Earlier hearings found Treasury Department officials told financial institutions that buying religious texts like a Bible, supporting former President Donald Trump, or shopping at sporting goods stores flags law-abiding Americans as potential domestic terrorists.
Also, “major banks have attended CISA Cybersecurity Advisory Committee meetings concerning misinformation and disinformation. For example, JPMorgan Chase attended one such meeting on March 21, 2022, 86 CISA considers ‘financial services’ to be ‘critical infrastructure’ that is put at risk by ‘the spread of false and misleading information,’” Tedesco’s testimony says.
CISA is the Department of Homeland Security agency that designated Americans’ “thoughts, ideas, and beliefs” as “critical infrastructure” to justify censoring tens of millions of Americans’ online speech about elections. It defines “malinformation” as true information that federal employees think should be accompanied by government talking points.
In the 2020 election cycle, CISA served as a “switchboard” that pressured social media companies into shutting up Americans who said things Democrats don’t like. That behavior is the subject of a major constitutional lawsuit, Murthy v. Missouri, now before the Supreme Court.
The unconstitutional social media censorship apparatus, Tedesco’s testimony shows, is being applied now to financial transactions. Indeed, CISA has stated it’s pursuing a “whole-of-government approach” to its communist social credit efforts. Canceling Americans’ bank accounts or seizing them like Canada did to donors to its trucker protest in 2022 is an even bigger threat to American liberties than canceling or secretly muting Facebook and X accounts, Tedesco noted.
“We don’t know the extent that AI is being used right now to make these decisions, but we know Congress is funding projects… supplying these AI tools to banks,” Tedesco told The Federalist during a Wednesday press conference. “The same problem we have of censorship at scale in the social media context, we have it in the financial context.”
Tedesco’s testimony gives many examples of banks pulling accounts from Christian charities with essentially zero explanation. Last April, Bank of America canceled the account of Indigenous Advance Ministries, a Tennessee-based charity that cares for orphans, prisoners, and sex trafficking victims in Uganda. It also canceled the account of an organization that donated to IAM.
“Indigenous Advance Ministries … had to tell its nine Ugandan employees to wait an extra week to receive a paycheck they depend on for survival,” Tedesco’s testimony says. “Like many of their countrymen, these Ugandans don’t live paycheck to paycheck, but meal to meal. Waiting an extra week for a paycheck in Uganda isn’t just inconvenient, it can be the difference between eating and going hungry.”
The bank would only explain by saying the charity is “operating in a business type we have chosen not to service at Bank of America.” Chase similarly debanked a charity founded by former U.S. Sen. Sam Brownback, the National Committee for Religious Freedom, in 2022. A Chase representative told the charity “the bank might reinstate the account if NCRF disclosed a list of donors who contributed 10 percent or more of its operating budget and divulged the criteria it uses to decide whom to support politically,” Tedesco says.
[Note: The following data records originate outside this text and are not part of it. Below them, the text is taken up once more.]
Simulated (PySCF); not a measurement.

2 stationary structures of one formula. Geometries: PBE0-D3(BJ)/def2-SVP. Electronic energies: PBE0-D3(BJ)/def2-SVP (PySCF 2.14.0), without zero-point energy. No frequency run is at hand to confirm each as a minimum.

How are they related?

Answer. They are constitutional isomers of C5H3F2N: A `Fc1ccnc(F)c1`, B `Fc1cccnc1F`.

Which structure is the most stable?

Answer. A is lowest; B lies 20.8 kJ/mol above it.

Thirteen ADF donors reported that their banks and the nation’s largest grantmaker from donor-advised funds, Fidelity Charitable, banned or delayed donations to ADF since 2019, Tedesco says. Because the leftist pressure group Southern Poverty Law Center designates Christian charities, including ADF, as “hate groups,” Impact Assets, Fidelity Charitable, the Chicago Community Foundation, and the Community Foundation of Greater Memphis wouldn’t let Americans send their own money to ADF.
ADF has won 15 cases at the U.S. Supreme Court in the last 30 years, while the Southern Poverty Law Center is an actual hate group and financial scam machine continually expressing bigoted animus and relentless persecution against Christians. Its “hate group” designation inspired a gunman to open fire on the Family Research Council’s offices in 2012.
Treasury officials also sent banks reports from the Anti-Defamation League and Institute for Strategic Dialogue slandering Christian charities as “hate groups” and symbols like the Celtic cross as a “hate symbol,” says a weaponization committee report published Wednesday.
ADF’s 2023 Viewpoint Diversity Score Business Index found more than half of large financial companies’ policies allow them to deny service based on customers’ religious or political beliefs. These are typically called “reputational risk” policies and often incorporate “hate speech” provisions that Soviet Communists added to international treaties after World War II. Banks’ “reputational risk” policies also act as a pretext to punish any clients who have been defamed by a media smear operation, even if the smears are fabricated.
“There is a real risk that these kinds of policies can be weaponized by third-party activists,” Tedesco told The Federalist Wednesday. “We’ve seen this a lot in the payment processing space where third-party activists will spin up some campaign to pressure some payment processor to deny service because they don’t like what (others) have to say.” Reputational risk “is an invitation to allow activists to determine how [banks] enforce their own policies.”
JPMorgan Chase debanked the Arkansas Family Council over its conservative views, a conservative organization for hosting Donald Trump Jr. and retired Lt. Gen. Michael Flynn. Wells Fargo wouldn’t process payments to The Ruth Institute, a Christian charity, falsely alleging it is “affiliated with a product/service that promotes hate, violence, harassment and/or abuse.” PayPal is notorious for refusing to provide service to Christians and conservatives.
“We have a chance to get ahead of this, unlike…with social media,” Tedesco said in the press conference. Opposition to discrimination in banking is bipartisan, and the social credit scoring tools are in their early stages of being deployed in financial data.